HARARE, Zimbabwe ? More teachers in Zimbabwe on Tuesday joined a national strike in which government workers are seeking to double their salaries.
Their action on the strike's second day, and the absence of more staff from government offices, began to disrupt routine services in the southern African nation.
Main schools in Harare sent pupils home early Tuesday as teachers heeded the call by labor leaders. They are demanding the lowest monthly salaries of $250 are raised to $538 to meet the minimum needs of an average family of five.

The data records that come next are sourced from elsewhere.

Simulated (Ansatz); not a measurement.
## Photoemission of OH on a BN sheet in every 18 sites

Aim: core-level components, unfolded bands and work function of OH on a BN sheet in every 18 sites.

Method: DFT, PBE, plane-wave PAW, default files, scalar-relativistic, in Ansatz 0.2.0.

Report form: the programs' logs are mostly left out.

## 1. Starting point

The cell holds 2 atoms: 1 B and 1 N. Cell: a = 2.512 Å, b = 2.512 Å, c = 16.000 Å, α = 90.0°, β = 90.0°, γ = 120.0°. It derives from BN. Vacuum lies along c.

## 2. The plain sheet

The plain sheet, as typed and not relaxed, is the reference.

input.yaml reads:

Zimbabwe Prime Minister's Morgan Tsvangirai's party, in charge of the labor and finance ministries in the nation's shaky coalition, said in a statement Tuesday it cannot meet the demands of 235,000 government employees without increased revenue from diamond mining controlled by the President Robert Mugabe's party.
The former opposition Movement for Democratic Change of Tsvangirai, a former labor leader, said it wanted to pay "a living wage" to ensure government facilities and departments provided viable services.
"It is possible to raise the funds if diamond revenues are remitted to the treasury" controlled by Finance Minister Tendai Biti, it said.
In his 2011 year-end budget statement, Biti said mining groups in the controversy-mired diamond fields of eastern Zimbabwe pledged to pay $600 million into state coffers this year. But possible profits from diamonds were far higher, he said.
Tsvangirai's party said Tuesday Mugabe's ZANU-PF party "continues to hold back on those national resources that should benefit all Zimbabweans."
Mugabe's party has denied hoarding revenues from diamonds. Human rights groups accuse the party and military chiefs of involvement in illicit diamond trade and rights violations and killings in eastern Zimbabwe, the recently discovered site of one of the world's largest alluvial diamond deposits.
The Apex Council, the umbrella body of public service labor groups, said in a statement the momentum of the five-day strike was building and its leaders were picketing schools and government offices where there were "pockets of resistance."
"The strike will demonstrate the seriousness and resolve workers can take on bread and butter issues," it said.
Lines of people seeking government services formed Tuesday at undermanned government offices that remained open. Nurses stayed at their posts awaiting a decision on strike action from their labor group, the Zimbabwe Nurses Association, health department officials said.
The militant Progressive Teachers Union, the second largest teachers' organization, said it had lost faith in the coalition that had failed to act against "workers who subsist on corruption." They were against the strike and kept some services running. In a statement Tuesday, it said politicians were using the teachers' plight for "sheer grandstanding" to score political points.
"No political party has been sympathetic to government employees ... at one time we were made to believe that the selling of diamonds shall neatly dress our wretched lives," the statement said.